Women's Basketball

WBB: Cyclones will focus on what they can control against Baylor

The best women’s basketball team in the Big 12 conference is the Baylor Bears. It usually is.

They’ve won the regular-season championship nine years in a row. They’ve won the Big 12 Tournament in eight of those seasons. They’ve never failed to reach the Sweet 16 at any time in that stretch and they won the national championship a year ago.

The Bears are dominant, and Iowa State knows that.

The Cyclones trail the all-time series with No. 2 Baylor by a large margin, winning only seven times in the 36 meetings between the two teams. Only once did Iowa State win in Waco.

On Tuesday (7:30 p.m. FS1), they’ll go for two.

“A road game at Baylor,” coach Bill Fennelly said trying to take in and almost analyze the challenge for a second. “We’re brutally honest with our players. You know what you’re getting into. They’re the best team in the country – the defending national champions.”

The odds aren’t in Iowa State’s favor.

So, what does someone stay to their team when facing a seemingly insurmountable challenge?

The wildly successful coach in his 25th year of an illustrious career tells his team to focus on Iowa State.

“The things that I tell our players (are), there are certain things that we can’t control,” Fennelly said. “They’re going to rebound. They are going to steal the ball. They are going to make shots. The one thing they cannot do, unless you allow it, is they can’t keep you from competing.”

Fennelly referenced something on Monday afternoon, saying that the multitude of games Iowa State has faced Baylor in are always different, but also always the same.

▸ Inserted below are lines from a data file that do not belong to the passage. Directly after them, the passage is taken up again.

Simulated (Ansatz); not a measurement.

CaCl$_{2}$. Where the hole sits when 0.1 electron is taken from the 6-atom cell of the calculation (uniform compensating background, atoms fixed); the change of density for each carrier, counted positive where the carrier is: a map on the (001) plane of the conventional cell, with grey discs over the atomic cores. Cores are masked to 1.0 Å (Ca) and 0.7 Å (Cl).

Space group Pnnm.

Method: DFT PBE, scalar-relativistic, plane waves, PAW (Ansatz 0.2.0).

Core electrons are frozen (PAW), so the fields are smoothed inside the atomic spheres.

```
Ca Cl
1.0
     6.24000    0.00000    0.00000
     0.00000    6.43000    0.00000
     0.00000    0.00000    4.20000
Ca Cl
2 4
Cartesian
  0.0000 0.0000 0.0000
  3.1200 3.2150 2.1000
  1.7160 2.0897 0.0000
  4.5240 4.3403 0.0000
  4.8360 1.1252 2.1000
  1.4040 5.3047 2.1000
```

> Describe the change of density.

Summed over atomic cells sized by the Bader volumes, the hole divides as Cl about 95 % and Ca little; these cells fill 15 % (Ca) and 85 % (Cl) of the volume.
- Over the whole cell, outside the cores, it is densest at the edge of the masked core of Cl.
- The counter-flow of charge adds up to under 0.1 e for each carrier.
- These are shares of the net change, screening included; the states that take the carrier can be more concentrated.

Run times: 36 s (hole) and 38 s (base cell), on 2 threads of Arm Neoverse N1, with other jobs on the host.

This year, the Bears don’t have one defining scorer. They have five players averaging double figures, including a lengthy star post in Lauren Cox.

Not all of the Bears teams have been constructed like this one, but almost all of them were this successful.

That’s what Fennelly meant.

“(You) can’t (let them) break your will,” Fennelly said. “That’s where they get you. They just impose themselves on you and teams kind of just shut it down. When that happens, they just knock you out. It’s Conor McGregor. It’s 40 seconds and you’re done.”

He scoffed at the words he had spoken, but it was a representation of what the Baylor program brings year in and year out.

It’s how Iowa State has approached each and every game similar to this one.

It’s how the Cyclones are looking at Tuesday night in Waco.

“I tell them it’s like a Rocky movie,” Fennelly said. “You’ve got to be standing when the bell rings at the end. I don’t care what the score is. People forget Rocky lost that fight, but he finished it.”